DUBAI // For visitors to the largest floating book fair docked at Port Rashid, the novels and non-fiction titles for sale are a secondary attraction.
The travel stories of the volunteers of the Logos Hope, which they willingly share as they assist book lovers, is what makes the liner a major draw.
The ship sailed into the emirate on Friday, replete with 400 volunteer crew from all over the world and an impressive display of 7,000 titles. The sale opened to the public yesterday afternoon.
Logos Hope is the fourth vessel belonging to GBA Ships, a not-for-profit organisation based in Germany. Its journey began two years ago in Europe and it has been in the Middle East for the past six months.
"There are many facets to the ship and its appeal differs from country to country," said Jessie LaPlue, the media relations officer of the fair.

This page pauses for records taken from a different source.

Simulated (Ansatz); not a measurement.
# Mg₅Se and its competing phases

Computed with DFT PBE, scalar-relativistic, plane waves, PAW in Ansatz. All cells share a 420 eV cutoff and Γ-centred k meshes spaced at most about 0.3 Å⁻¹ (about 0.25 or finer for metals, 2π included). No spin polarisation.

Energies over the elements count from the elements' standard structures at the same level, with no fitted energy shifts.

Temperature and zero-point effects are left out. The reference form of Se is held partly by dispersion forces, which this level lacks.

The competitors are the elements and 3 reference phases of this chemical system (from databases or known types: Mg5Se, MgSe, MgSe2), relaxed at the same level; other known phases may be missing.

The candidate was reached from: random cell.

"In some lower developing countries, like in Africa, we have scores of people standing in line for hours to gain access to the books, because education for some is a luxury there," she said. "But in many other countries, people are fascinated by the volunteer work.
"It surprises people how the members have left their jobs and life to be on a ship … and they aren't even being paid for it."
Crew members enrol with the shared goal of making a difference through charity projects and spreading the word of cultures existing in harmony.
Ms LaPlue, a university graduate, has been on the ship for a year and has already visited 15 countries. For her, the adventure has been a crash course in cultures. "As a crew we see this as an opportunity to build relationships with the locals and share our experiences."
Every member, from engineers to the cooks, commits to a non-paid service on the ship for a certain number of years. During that time, they have the opportunity to learn life skills and serve the community they are based in.
Matthew Dent joined the team when he was 18. Although he aspires to continue his education in the audio-visual field, the past three years aboard the ship have broadened his perspective of the world.
"On the ship I have received a lot of training in various areas and have got qualifications that will be beneficial when I go back," the Australian crew member who works in the control room said. "I have been able to step into different leadership positions as well."
Volunteers who are assigned to the book fair are well informed about the titles and can assist visitors with the English as well as Arabic books, which they have added for people in the Emirates.
"When we go to ports where the primary language is something else, we source books from local distributors," Ms LaPlue said.
"We work with the country's officials to bring books that are relevant and make sure they are not offensive to the culture." She said the children's section was the largest as the crew planned to host school visits.
Caroline Geluk, a Dubai resident from the Netherlands who was at the fair with her three children, said she wasn't planning to buy too many books, but wanted to meet some of the crew members.
"I know the mission of the ship and find it interesting," Mrs Geluk said. "We get to meet so many people and the fact that they are volunteers has aroused my curiosity.
"In fact, we met a Dutch lady on the ship and coincidently we have a common friend in Lebanon, which is so exciting."
Another resident, Nita Ved, 46, said interacting with the people behind the fair was a good lesson for youngsters. "It teaches them about being selfless and the members provide a good example of unity," she said.
Ms LaPlue said about 40 to 60 new members would fly into Abu Dhabi next month to replace retiring crew members. "We encourage UAE residents to sign up for the cause as well."
The Logos Hope will be open in Dubai at Port Rashid until February 5. Opening hours are 1pm to 10.30pm from Saturday to Wednesday, and 4pm to 10.30pm on Thursday and Friday. Logos Hope will be open in Abu Dhabi from February 7 until February 19.